As I Tweeted, this proves that a lot of "experts" don't know shit.  If Kiper and McShay get anything right at all it's because A) It's so blindingly obvious anyone who watches 15 minutes of SportsCenter can figure it out or B) Because they make 10,000 mock drafts per year, right up until the afternoon of the draft, they're bound to get SOMETHING right along the way.  I mean I probably couldn't sink a half-court 3-point shot in basketball but if you give me 10,000 tries the laws of probability favor me to get at least one to go in.

These people pretend to have inside knowledge, but as ESPN's DJ Gallo pointed out, if you're the front office of a football team, why would you tell someone on TV what you're really going to do?  Why give 31 other teams (especially those higher up than you in draft order) a look at your cards?  It makes much more sense to feed Kiper and McShay a steady stream of bullshit.  Instead of saying, "Oh yeah we love that offensive lineman from CMU." you say you're really interested in Geno Smith.  Then your competition gets worried they might have missed something in their scouting or if they've been after Smith, maybe they trade with you to make sure they can get him and so on.  And let's face it, a lot of these "sources" they claim to have are probably interns or the guy who cleans the toilets at the team facility, not really privy to the actual high-end discussions.

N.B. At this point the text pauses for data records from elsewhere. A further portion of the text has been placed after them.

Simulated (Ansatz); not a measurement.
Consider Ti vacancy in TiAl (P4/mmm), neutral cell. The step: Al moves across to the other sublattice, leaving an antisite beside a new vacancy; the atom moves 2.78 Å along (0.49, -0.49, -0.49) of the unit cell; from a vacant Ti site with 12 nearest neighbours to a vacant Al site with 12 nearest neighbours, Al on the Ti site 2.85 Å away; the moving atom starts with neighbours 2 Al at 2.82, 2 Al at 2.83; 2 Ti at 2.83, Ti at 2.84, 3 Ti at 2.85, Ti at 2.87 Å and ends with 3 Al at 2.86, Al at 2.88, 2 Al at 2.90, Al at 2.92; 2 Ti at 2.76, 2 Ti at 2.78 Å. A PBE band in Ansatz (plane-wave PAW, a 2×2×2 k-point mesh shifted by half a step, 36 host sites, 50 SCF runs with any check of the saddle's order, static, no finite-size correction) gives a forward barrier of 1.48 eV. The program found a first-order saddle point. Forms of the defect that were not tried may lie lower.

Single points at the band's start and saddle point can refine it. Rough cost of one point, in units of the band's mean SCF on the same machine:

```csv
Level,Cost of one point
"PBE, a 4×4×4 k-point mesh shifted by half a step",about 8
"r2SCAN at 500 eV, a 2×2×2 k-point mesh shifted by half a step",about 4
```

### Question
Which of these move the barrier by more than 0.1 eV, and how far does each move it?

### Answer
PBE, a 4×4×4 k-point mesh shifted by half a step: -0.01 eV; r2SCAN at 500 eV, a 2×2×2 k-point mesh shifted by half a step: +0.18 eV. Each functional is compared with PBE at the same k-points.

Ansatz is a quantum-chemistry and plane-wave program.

That's something that was often noted in the Tuesday Morning Quarterback column I used to read on ESPN.  Those who claim to have insider knowledge are usually full of crap.  It's like all those infomercials you see on TV.  I mean if there really was some wonderdrug that could instantly take inches from your belly or make you look 10 years younger, don't you think some huge conglomerate would have it locked up and not let some shyster hawk it on TV for $10 a bottle?

So yeah it annoys me these people get paid probably five times what I do to do their jobs badly.  Really, if I'm a penny off something at my job I get reamed out by the Boss and yet these guys are wrong all the freaking time and they still get to go on the air to spout nonsense.  It's ridiculous.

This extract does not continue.